‘New World Water’ exhibit makes a splash

Corrections: This article has several errors. First, The Setonian incorrectly identified Samantha Becker as Samantha Decker. Second, in paragraph 5, the word should be “immigrant,” not “migrant.” The artist Nancy Crasco, was misidentified as Nancy Cohen. In paragraph 7, the art piece was identified incorrectly as “Waterfalls,” when it should be written as “Water falls.” In paragraph 12, the artist’s name should be Kimberly Parra, not Pana the work is called “Garden of Living Images,” by Keren Anavy, not “The Babylon Gardens.”

A new exhibit called “New World Water,” curated by Samantha Decker, a graduate student in the museum professions program, opened on Nov. 4 in the Walsh Gallery. Decker said she wanted to highlight the difference between the two halves of water as we see it today. In different parts of the world, there is a lack of accessibility to clean water, which is focused on in the exhibit.

When Jeanne Brasile, the Walsh Gallery director, wanted to do an exhibit about water, Decker is able to present her vision.

“I quickly realized that the topic of water was not that black and white; there was so much more to it,” Decker said. “What I ended up with in this exhibit was a multitude of pieces that were having a conversation with each other. Each piece says something different about water and comes at the theme from a different angle.”

There were several pieces that reflected the theme. Aileen Bassis’ piece, “I Crossed Borders,” highlights the struggles of many different refugees and migrants all around the world as they made their journeys to a better life across large dangerous bodies of water. Her artwork drew attention specifically to the Mediterranean Sea, which has been named the deadliest sea for migrants.

Another piece, Nancy Cohen’s “Polar Bear Light,” showcased the effects of the warming of the globe and what that does to the ecosystems of the polar bears as the ice caps melt and they lose their land. Cohen’s creation depicted the polar bears fading into the picture, which could be interpreted as them fading out of existence.

A work entitled “Waterfalls” was created by an artist named Woolpunk. The piece featured a waterfall that was knitted together with cloth, and woven into it were various pieces of trash commonly found in and around waterfalls. The entire visual was colored white and silver.

Woolpunk wanted to create something about waterfalls. After finding inspiration from waterfalls in the area, she noticed the trash around it and wanted to incorporate it in her work.

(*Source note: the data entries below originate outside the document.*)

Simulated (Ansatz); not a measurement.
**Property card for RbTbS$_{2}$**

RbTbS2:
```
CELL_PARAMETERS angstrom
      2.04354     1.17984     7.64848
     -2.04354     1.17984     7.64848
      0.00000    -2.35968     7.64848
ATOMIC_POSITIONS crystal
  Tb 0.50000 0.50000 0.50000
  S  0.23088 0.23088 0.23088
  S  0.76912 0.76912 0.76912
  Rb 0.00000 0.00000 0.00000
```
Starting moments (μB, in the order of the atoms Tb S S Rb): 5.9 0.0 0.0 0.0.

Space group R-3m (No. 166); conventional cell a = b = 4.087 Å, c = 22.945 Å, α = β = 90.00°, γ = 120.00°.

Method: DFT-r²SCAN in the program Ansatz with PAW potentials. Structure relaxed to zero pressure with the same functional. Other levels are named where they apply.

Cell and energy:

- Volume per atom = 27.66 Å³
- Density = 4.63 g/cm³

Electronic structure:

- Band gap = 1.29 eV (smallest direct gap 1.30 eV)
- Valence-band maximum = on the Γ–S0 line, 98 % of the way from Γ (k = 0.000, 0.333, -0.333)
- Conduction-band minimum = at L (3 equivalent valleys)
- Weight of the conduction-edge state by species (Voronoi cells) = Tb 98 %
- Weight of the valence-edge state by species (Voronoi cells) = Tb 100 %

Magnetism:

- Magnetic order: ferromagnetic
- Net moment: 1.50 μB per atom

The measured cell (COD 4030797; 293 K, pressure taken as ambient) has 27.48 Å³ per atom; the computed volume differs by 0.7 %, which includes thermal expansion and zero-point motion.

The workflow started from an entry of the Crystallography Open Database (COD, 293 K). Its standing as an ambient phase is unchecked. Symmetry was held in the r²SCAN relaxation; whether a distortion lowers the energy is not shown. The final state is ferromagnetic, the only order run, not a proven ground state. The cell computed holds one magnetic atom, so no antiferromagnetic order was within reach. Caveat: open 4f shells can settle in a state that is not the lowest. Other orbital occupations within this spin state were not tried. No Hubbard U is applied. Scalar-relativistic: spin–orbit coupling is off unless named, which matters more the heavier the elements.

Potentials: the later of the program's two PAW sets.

“In all of my work, I try to inspire social change,” Woolpunk said. “In this case, I wanted to draw attention to the issue we have with our water today. So much of it has been polluted, and it’s very disappointing.”

Decker talked about the difficult parts of curating an exhibit. She had trouble finding ways to properly utilize the entire space of the gallery. However, her dad’s 3-D model of the gallery helped figure out the best fit for the exhibit.

Jonquil Moore/Staff Photographer
Attendees at the “New World Water” exhibit gather around and discuss the different artwork.

“The other part that I would say was the most difficult was making sure that all the different perspectives were shown in a cohesive way,” Decker said. “Water is a very broad subject, and many people have different views on it based on their life experiences, so it is important to have all of those views represented.”

Seton Hall students also admired the exhibit. Kimberly Pana, a junior environmental studies and political science major, shared her personal favorites at the exhibit. “The Babylon Gardens piece is probably my favorite in this exhibit,” Pana said. “I just love watercolor, and there was just something about it. It’s something you can’t really put into words, it just kind of drew me in.”

The “New World Water” exhibit depicted many different perspectives on the various roles water has played and continues to play in our society today. It will continue to be on display in the Walsh Gallery until the end of the semester.

“This is a discursive exhibition, meaning that all the pieces are having a conversation with each other,” Brasile said. “As opposed to one message that every single piece is trying to convey, this exhibition instead takes an overlying theme, in this case water, and shows a bunch of different pieces that all have different takes on the subject.”